Wake County Schools

Good Friday, Saturdays will be snow make-up days for Wake schools

Wake County students will head to school on Good Friday, as well as one Saturday each in April and May, to make up dates missed due to last week's snow storms.

Posted Updated

CARY, N.C. — Wake County students will head to school on Good Friday, as well as one Saturday each in April and May, to make up dates missed due to last week’s snow storms.

The dates were approved during a school board work session on Tuesday. School board Chairwoman Christine Kushner said a final decision on which Saturdays could be made “within the next day or so.” The Saturdays would be full school days.

School officials knew their decision would not be popular with everyone.

"No matter when we schedule, I know we are going to have conflict," said Cathy Moore, the district's deputy superintendent for school performance.

And they were right.

"Twitter erupted with very negative responses," said Sophia Walsh, a senior at Apex High School. "A lot of us have family commitments that have been set for a while, and if we miss those school days, they count as absences and they are unexcused."

Reaction on the social media website included:

  • "So you are making Christians go to school on Good Friday, the day Jesus died on the cross," wrote @elisahaire.
  • "Good Friday is the lord's day, so no," wrote @kake_mix.
  • "It is beyond disrespectful to schedule a makeup day on a religious holiday. Do you expect kids to come on Easter too? I'm disgusted," wrote @cristinm.

"That is a very important day for a lot of people," Walsh added.

The decision, school leaders said, was the best solution to have the same make-up days across nine different school calendars.

"Again, parents have made plans and whatever day we pick there is going to be conflict," Kushner said. "We are looking for the least disruptive solution."

Wake County schools previously announced that students will attend a full day of school on March 6 and April 17, both former early-release days, to make up snow days from Feb. 17-20. All three of the new make-up days also will be full school days, not half-days, as is usually the case when school is held on Saturdays.

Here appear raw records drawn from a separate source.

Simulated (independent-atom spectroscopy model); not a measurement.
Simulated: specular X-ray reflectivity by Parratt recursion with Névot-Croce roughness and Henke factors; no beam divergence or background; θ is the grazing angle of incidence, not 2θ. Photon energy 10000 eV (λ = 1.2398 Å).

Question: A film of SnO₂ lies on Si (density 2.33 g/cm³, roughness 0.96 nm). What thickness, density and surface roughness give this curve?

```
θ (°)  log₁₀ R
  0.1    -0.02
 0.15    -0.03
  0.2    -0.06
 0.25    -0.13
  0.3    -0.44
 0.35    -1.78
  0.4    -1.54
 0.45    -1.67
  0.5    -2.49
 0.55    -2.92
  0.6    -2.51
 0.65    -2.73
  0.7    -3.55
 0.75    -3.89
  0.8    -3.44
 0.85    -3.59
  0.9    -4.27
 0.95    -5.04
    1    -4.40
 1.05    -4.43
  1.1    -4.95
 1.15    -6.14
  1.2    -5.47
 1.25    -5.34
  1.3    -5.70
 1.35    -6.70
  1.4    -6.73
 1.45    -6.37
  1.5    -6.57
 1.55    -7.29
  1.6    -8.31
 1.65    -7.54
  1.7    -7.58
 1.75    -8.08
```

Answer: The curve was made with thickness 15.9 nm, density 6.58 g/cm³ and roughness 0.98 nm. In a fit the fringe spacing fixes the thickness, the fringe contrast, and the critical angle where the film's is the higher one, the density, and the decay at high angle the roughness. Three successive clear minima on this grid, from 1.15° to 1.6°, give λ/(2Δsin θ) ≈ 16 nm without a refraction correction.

During Tuesday’s school board meeting, Superintendent Jim Merrill explained the district’s decision process in whether to close or delay schools due to weather.

“While we prefer to make the call early in the evening to accommodate family schedules and to hit the deadlines of most of the media outlets, forecasts don’t always allow for that,” he said. “In those cases, we repeat the sequence all over again, either after sunset when temperatures drop below freezing or in the middle of the night if necessary.”

Merill’s comments came as Wake County and other school districts were criticized by parents for their handling of recent weather school closures.
Wake County schools received complaints after the district announced school closures about three hours after other Triangle school districts made similar decisions on Feb. 18. Parents also complained about the tone of the district’s Twitter messages, which some said seemed more condescending than serious, as many awaited a decision from the state’s largest school district.

On Feb. 24, most school districts were open as snow began falling. Moore County Schools was open for a full day. Schools in Durham and Wake counties originally opened, but canceled classes by 7:30 a.m. while some students were already on buses. Students in Nash-Rocky Mount Schools made it to class, but were dismissed from school by 9:45 a.m.

In Wake County, deciding whether to close schools involves multiple conversations with the state Department of Transportation and other agencies to determine road conditions, as well as a follow up conference call at 4 a.m., said Merrill, who added that officials consider the safety of school busses and high school drivers.

“Most folks think, ‘Well the buses can roll,’” he said. “It’s the student driver who has no experience, has only been behind the wheel in some cases for a month or two, and they sometimes start driving at 6:45 in the morning. We consider the fact that it takes almost three hours to deliver students via buses. Three hours to get them back home again also.”

Making that decision, at times, can be a guessing game, Merrill said.

“The conditions of primary roads, secondary roads, subdivision streets and dozens of bus loops all enter into the equation,” he said. “Sometimes we’re right on it, we hit it well. Sometimes we don’t, and that’s especially true when the weather forecast leaves everyone guessing, as occurred a few days ago.”

Merrill said he sympathized with parents regarding their frustrations with late decisions on school closures.

“Ask any parent if a few hours’ notice is enough time to change child care plans,” he said. “You’ll get the same reply from us when it comes to changing the routine of a school system.”

In other school board business:

  • Broughton and Athens Drive high schools will become overflow schools for Enloe High School, the school board approved unanimously. Martin Luther King Jr. Boulevard will be the dividing line determining which school students attend. The decision impacts students in all grades, but does not affect magnet application students.